Deploying with Kubernetes¶

Table of Contents

Overview
Prerequisites
Installing the Xilinx device plugin for Kubernetes
Deploying User Pods

Overview ¶

The Xilinx device plugin for Kubernetes is a daemonset deployed on a Kubernetes cluster which:

Discovers the Xilinx cards inserted in each node of the cluster and expose information about the devices and their properties
Enables containers to access Xilinx cards installed in the worker nodes of the Kubernetes cluster

When the plugin mounts a Xilinx card, all the devices located on that card become available to the container. Since there are two Xilinx devices per Alveo U30 card, the Xilinx device plugin will always mount the two devices of each Alveo U30 card. In the pod-description file, the “limits” field can used to control how many cards are mounted, but both devices of the card will always be mave available to the container. For instance, on a vt1.6xl instance, the “xbutil command” will show 4 devices but a description of the Kubernetes worker node will show 2 Xilinx cards. The limit can be set to 1 in the pod-description file, in which case the container will have access to 2 devices.

The plugin is available on the ECR repository: https://gallery.ecr.aws/xilinx_dcg/k8s-fpga-device-plugin

The following instructions explain how to install the Xilinx device plugin for Kubernetes and how to deploy user pods with access to Xilinx devices.

In addition, a comprehense step-by-step guide on how to run containerized workloads on Amazon ECS and Amazon EKS can be found on the AWS Compute Blog: https://aws.amazon.com/blogs/compute/deep-dive-on-amazon-ec2-vt1-instances/

Prerequisites ¶

The following instructions assume that your system satisfies the following requirements:

An Amazon EKS cluster is created and the Xilinx Video SDK is installed on all Amazon EC2 VT1 worker nodes
The client is configured to access the EKS cluster:
- The AWS CLI is installed and the access key is correctly configured
- eksctl is installed
- kubectl is installed and connected to the EKS cluster of Amazon EC2 VT1 nodes

For additional information about Amazon EKS, refer to the Amazon EKS user guide: https://docs.aws.amazon.com/eks/latest/userguide/getting-started.html

Installing the Xilinx device plugin for Kubernetes ¶

The following steps require kubectl to be connected to your EKS cluster. After the Xilinx device plugin for Kubernetes is installed, no additional configuration is needed when adding nodes to the cluster.

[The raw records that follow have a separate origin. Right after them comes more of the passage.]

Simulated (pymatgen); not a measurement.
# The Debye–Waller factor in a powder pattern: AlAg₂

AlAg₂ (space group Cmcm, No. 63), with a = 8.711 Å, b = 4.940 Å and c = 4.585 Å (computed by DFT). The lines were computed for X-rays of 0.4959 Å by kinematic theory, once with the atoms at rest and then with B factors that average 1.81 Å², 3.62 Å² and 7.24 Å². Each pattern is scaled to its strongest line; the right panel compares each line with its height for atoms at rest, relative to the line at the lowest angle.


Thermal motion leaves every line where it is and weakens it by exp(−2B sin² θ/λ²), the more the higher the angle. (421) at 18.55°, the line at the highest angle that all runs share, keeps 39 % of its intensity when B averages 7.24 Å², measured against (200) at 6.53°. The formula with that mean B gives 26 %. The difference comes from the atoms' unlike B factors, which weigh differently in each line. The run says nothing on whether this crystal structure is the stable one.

Create a file called xilinx-device-plugin.yml and paste the following content in it:

apiVersion: apps/v1
kind: DaemonSet
metadata:
  name: fpga-device-plugin-daemonset
  namespace: kube-system
spec:
  selector:
    matchLabels:
      name: xilinx-fpga-device-plugin
  template:
    metadata:
      annotations:
        scheduler.alpha.kubernetes.io/critical-pod: ""
      labels:
        name: xilinx-fpga-device-plugin
    spec:
      tolerations:
      - key: CriticalAddonsOnly
        operator: Exists
      containers:
      - image: public.ecr.aws/xilinx_dcg/k8s-fpga-device-plugin:1.0.100
        name: xilinx-fpga-device-plugin
        securityContext:
          allowPrivilegeEscalation: false
          capabilities:
            drop: ["ALL"]
        volumeMounts:
          - name: device-plugin
            mountPath: /var/lib/kubelet/device-plugins
      volumes:
        - name: device-plugin
          hostPath:
            path: /var/lib/kubelet/device-plugins

Deploy the Xilinx device plugin as a daemonset:

# Apply the Xilinx device plugin
kubectl apply -f ./xilinx-device-plugin.yml

# Check the status of daemonset:
kubectl get daemonset -n kube-system

# Check the status of device-plugin pod:
kubectl get pod -n kube-system

List visible nodes and check Xilinx resources available:

# Get node names
kubectl get node

# Check Xilinx resources available in specific worker node
kubectl describe node <node-name>

For each node, you will see a similar report:

Name:               ip-192-168-58-12.ec2.internal
Roles:              <none>
......
Capacity:
  attachable-volumes-aws-ebs:                  39
  cpu:                                         24
  ephemeral-storage:                           104845292Ki
  hugepages-1Gi:                               0
  hugepages-2Mi:                               0
  memory:                                      47284568Ki
  pods:                                        15
  xilinx.com/fpga-xilinx_u30_gen3x4_base_1-0:  2
Allocatable:
  attachable-volumes-aws-ebs:                  39
  cpu:                                         23870m
  ephemeral-storage:                           95551679124
  hugepages-1Gi:                               0
  hugepages-2Mi:                               0
  memory:                                      46752088Ki
  pods:                                        15
  xilinx.com/fpga-xilinx_u30_gen3x4_base_1-0:  2

In this example, 2 Alveo U30 cards are available in the node.

Deploying User Pods ¶

Paste and customize the content below in a pod-description yaml file:

apiVersion: v1
kind: Pod
metadata:
  name: <pod-name>                                     # Choose a unique test pod name
spec:
  containers:
  - name: <container-name>                             # Choose a unique container name
    image: <path-to-docker-image>                      # Path to the Docker image on ECR
    resources:
      limits:
        xilinx.com/fpga-xilinx_u30_gen3x4_base_1-0: 1  # Number of Alveo U30 cards which should be mounted
    command: ["/bin/sh"]
    args: ["-c", "while true; do echo hello; sleep 10;done"]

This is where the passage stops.